Fittingly, the man known for a 24/7 work ethic had to work to reach the milestone. Asmussen notched his 9,998th and 9,999th career North American victories within a half-hour of each other Saturday at Oaklawn and Sam Houston Race Park, respectively.

Asmussen lost his next 33 starts, misfiring with heavy favorites and unable to script the storybook ending at Oaklawn – Keith James Asmussen riding a horse owned and trained by his father or one trained by his father and owned by the jockey’s younger brother, Erik. It was the aptly named Bet He’s Ready, owned by Texan and longtime Steve Asmussen client Mike McCarty, who finally delivered the milestone victory.

“I think if anything it just makes it that much more of a significant accomplishment, proving how hard it can be,” Asmussen said. “We obviously had several horses that I did not think could lose and obviously they did. Obviously, they’re so sure of the outcome, they’ll let you bet on it. That’s how horse racing is.”

This weekend, Asmussen has eight runners Friday, 10 runners on Saturday and four on Sunday. Among his horses entered Saturday are Grand Love in the $300,000 Honeybee Stakes (G3) and Gun Pilot, Powerful and Red Route One in the $1 million Rebel Stakes (G2). He will be seeking his fifth Rebel victory following Snuck In (2000), Wayward Passage (2002), Curlin (2007) and Long Range Toddy (2019).

A former jockey, Asmussen turned to training in the mid-1980s after he became too heavy to ride. Asmussen’s first career winner as a trainer (Victory’s Halo) was July 19, 1986, at Ruidoso Downs in New Mexico, according to Equibase. The purse was just $2,600.

“I think I was 1 for 15, with like $2,200, $2,300 in earnings in 1986 as a trainer,” Asmussen said. “She won in the summer. And what was it, seven months before my second win? Rock Finder, I think, was my second winner ever. She was a filly that my dad ended up with and I think she gave us, probably, five, six different Texas-bred stakes winners out of that family. You think of how far so many things go back in horse racing.”

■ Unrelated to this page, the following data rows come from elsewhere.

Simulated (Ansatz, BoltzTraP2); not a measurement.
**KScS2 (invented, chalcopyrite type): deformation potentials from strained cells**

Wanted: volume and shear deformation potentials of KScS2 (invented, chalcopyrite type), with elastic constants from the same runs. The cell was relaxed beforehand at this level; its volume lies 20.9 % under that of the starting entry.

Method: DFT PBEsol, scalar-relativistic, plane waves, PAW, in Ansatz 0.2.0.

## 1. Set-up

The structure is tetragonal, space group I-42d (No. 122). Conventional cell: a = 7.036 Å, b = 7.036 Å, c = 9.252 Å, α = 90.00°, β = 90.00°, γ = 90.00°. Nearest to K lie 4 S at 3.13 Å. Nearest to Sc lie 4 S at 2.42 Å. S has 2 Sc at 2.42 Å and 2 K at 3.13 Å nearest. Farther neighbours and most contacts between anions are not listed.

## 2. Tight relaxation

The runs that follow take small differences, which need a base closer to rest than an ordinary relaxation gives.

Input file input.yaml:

After a pedestrian start, Asmussen’s training career began to soar in the mid-1990s, and his numbers have become staggering. He credits his first nationally prominent runner, Valid Expectations, a two-time stakes winner in 1996 at Oaklawn, for opening the doors to better stock. Asmussen, already managing a vast stable, was North America’s winningest trainer for the first time in 2002 with 407 victories. He won a North American-record 555 races in 2004, then broke his record in 2008 (621) and again in 2009 (650).

Boosted by two-time Horse of the Year Curlin, Asmussen led North America in purse earnings for the first time in 2008 ($24,223,187). Curlin represented Asmussen’s first Triple Crown victory in the 2007 Preakness. Asmussen repeated as North America’s purse earnings leader in 2009 ($21,884,695) when he guided the filly, Rachel Alexandra, to a Preakness victory and Horse of the Year honors. Asmussen was honored with an Eclipse Award as the country’s outstanding trainer in 2008 and 2009 and inducted into the National Museum of Racing and Hall of Fame in 2016.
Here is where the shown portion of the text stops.